BlakJak:stinger:When myself, my wife and two kids all want to stream different video content, ADSL is insufficient. VDSL would probably hav been insufficient too. And don't ask what happens when one of our machines starts background-downloading updates whilst this is occurring. One of the biggest reasons for fatter pipes is the ability to have multiple users doing what they need to do without impinging on everyone else.703: A whole bunch of people being able to stream netflix or youtube without buffering is hardly the business case that the nation should be spending billion of dollars investing in, they go to off shore tech companies which don't even pay tax here.

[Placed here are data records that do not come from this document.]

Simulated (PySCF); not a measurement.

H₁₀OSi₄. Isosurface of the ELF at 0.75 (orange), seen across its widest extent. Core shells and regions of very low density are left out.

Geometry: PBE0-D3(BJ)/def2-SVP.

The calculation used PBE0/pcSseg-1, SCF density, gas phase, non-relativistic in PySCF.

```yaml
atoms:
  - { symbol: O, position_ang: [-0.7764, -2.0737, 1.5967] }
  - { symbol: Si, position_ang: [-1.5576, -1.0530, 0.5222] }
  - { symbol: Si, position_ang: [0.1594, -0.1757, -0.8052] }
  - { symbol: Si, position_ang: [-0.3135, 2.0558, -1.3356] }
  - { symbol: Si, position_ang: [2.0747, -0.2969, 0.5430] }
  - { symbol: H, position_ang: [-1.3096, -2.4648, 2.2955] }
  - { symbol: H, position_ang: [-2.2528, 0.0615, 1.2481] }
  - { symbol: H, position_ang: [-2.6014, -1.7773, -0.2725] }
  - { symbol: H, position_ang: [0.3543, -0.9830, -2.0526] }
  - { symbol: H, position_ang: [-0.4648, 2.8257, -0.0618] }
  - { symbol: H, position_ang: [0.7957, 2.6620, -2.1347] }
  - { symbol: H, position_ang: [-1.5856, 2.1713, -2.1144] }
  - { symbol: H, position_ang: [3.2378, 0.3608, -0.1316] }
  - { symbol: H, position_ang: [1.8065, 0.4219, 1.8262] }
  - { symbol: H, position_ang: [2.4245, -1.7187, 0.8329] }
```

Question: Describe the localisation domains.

All the major players (Netflix, Lightbox, Neon, Google and Spotify) pay GST on revenue raised from NZ customers. And if the business case is not for customers who stream video, what is it? I can't think of any other case where ADSL is not sufficient. (for me higher upstream bandwidth helps with my off site backups)
That and the copper network is aging and deteriorates from distance and time so needing to constantly repair / replace it is an ongoing issue.
Fibre doesn't have that problem and as long as it is installed properly (which we all know there are a LOT of dodgy installs!) then it should have a 50 year lifespan. Then upgrading the bits at either end will give you increasing speeds.
That being said I struggle with how an average 4/5 person household would *EVER* need more than 1GB/500Mb service since even 8K content at 50Gbit/s that's a lot of streams concurrently.
But horizontally scaling that to the counties 1.4M+ fixed broadband connections will be interesting. However with the continual growth of CDN traffic from the above video streaming services I see the majority of content being served onshore with only the metadata / auth being offshore and the CDNs being filled at a time convenient to the RSPs.
New Zealand has excellent broadband today with VDSL covering 85% and it will only get better with the ongoing UFB Build. The main issue will be around the 1-3% who live in very rural areas who either can't get mobile coverage or can get coverage but "need" (questionable with 120/240GB plans IMHO) more than today's allocated Mobile Broadband allocation. And for those poor suckers on Conklins Chorus just needs to say "sorry we are shutting them down on x date" and stick to their guns and take the heat.